Re: [PATCH] Use indexes on the subscriber when REPLICA IDENTITY is full on the publisher - Mailing list pgsql-hackers

From Önder Kalacı
Subject Re: [PATCH] Use indexes on the subscriber when REPLICA IDENTITY is full on the publisher
Date
Msg-id CACawEhXbw==K02v3=nHFEAFJqegx0b4r2J+FtXtKFkJeE6R95Q@mail.gmail.com
Whole thread Raw
In response to Re: [PATCH] Use indexes on the subscriber when REPLICA IDENTITY is full on the publisher  (Peter Smith <smithpb2250@gmail.com>)
Responses Re: [PATCH] Use indexes on the subscriber when REPLICA IDENTITY is full on the publisher
Re: [PATCH] Use indexes on the subscriber when REPLICA IDENTITY is full on the publisher
List pgsql-hackers
Hi Peter, all

Thanks for the detailed review!


1. Commit message

1a.
Majority of the logic on the subscriber side has already existed in the code.

1b.
Second, when REPLICA IDENTITY IS FULL on the publisher and an index is
used on the subscriber...


1c.
Still, below I try to show case the potential improvements using an
index on the subscriber
`pgbench_accounts(bid)`. With the index, the replication catches up
around ~5 seconds.
When the index is dropped, the replication takes around ~300 seconds.

"show case" -> "showcase"

Applied your suggestions to 1a/1b/1c/

~

1d.
In above text, what was meant by "catches up around ~5 seconds"?
e.g. Did it mean *improves* by ~5 seconds, or *takes* ~5 seconds?

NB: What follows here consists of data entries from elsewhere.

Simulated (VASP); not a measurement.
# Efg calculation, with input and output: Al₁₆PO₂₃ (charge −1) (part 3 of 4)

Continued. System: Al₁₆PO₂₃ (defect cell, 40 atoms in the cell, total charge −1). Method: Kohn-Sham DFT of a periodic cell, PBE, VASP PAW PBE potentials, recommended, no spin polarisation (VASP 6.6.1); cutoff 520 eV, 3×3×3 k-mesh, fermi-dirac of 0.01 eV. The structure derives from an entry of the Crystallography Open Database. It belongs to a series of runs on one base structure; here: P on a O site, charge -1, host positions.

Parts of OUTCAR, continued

It "takes" 5 seconds to replicate all the changes. To be specific, I execute 'SELECT sum(abalance) FROM pgbench_accounts' on the subscriber, and try to measure the time until when all the changes are replicated. I do use the same query on the publisher to check what the query result should be when replication is done.

I updated the relevant text, does that look better?
 
~

1e.
// create one indxe, even on a low cardinality column

typo "indxe"

======

fixed.

Also, I realized that some of the comments on the commit message are stale, updated those as well.

 

2. GENERAL

2a.
There are lots of single-line comments that start lowercase, but by
convention, I think they should start uppercase.

e.g. + /* we should always use at least one attribute for the index scan */
e.g. + /* we might not need this if the index is unique */
e.g. + /* avoid expensive equality check if index is unique */
e.g. + /* unrelated Path, skip */
e.g. + /* simple case, we already have an identity or pkey */
e.g. + /* indexscans are disabled, use seq. scan */
e.g. + /* target is a regular table */

~~

Thanks for noting this, I didn't realize that there is a strict requirement on this. Updated all of your suggestions, and realized one more such case.

Is there documentation where such conventions are listed? I couldn't find any.
 

2b.
There are some excess blank lines between the function. By convention,
I think 1 blank line is normal, but here there are sometimes 2.

~~

Updated as well.
 

2c.
There are some new function comments which include their function name
in the comment. It seemed unnecessary.

e.g. GetCheapestReplicaIdentityFullPath
e.g. FindUsableIndexForReplicaIdentityFull
e.g. LogicalRepUsableIndex

======

Fixed this as well.
 

3. src/backend/executor/execReplication.c - build_replindex_scan_key

- int attoff;
+ int index_attoff;
+ int scankey_attoff;
  bool isnull;
  Datum indclassDatum;
  oidvector  *opclass;
  int2vector *indkey = &idxrel->rd_index->indkey;
- bool hasnulls = false;
-
- Assert(RelationGetReplicaIndex(rel) == RelationGetRelid(idxrel) ||
-    RelationGetPrimaryKeyIndex(rel) == RelationGetRelid(idxrel));

  indclassDatum = SysCacheGetAttr(INDEXRELID, idxrel->rd_indextuple,
  Anum_pg_index_indclass, &isnull);
  Assert(!isnull);
  opclass = (oidvector *) DatumGetPointer(indclassDatum);
+ scankey_attoff = 0;

Maybe just assign scankey_attoff = 0 at the declaration?


Again, lack of coding convention knowledge :/ My observation is that it is often not assigned during the declaration. But, changed this one.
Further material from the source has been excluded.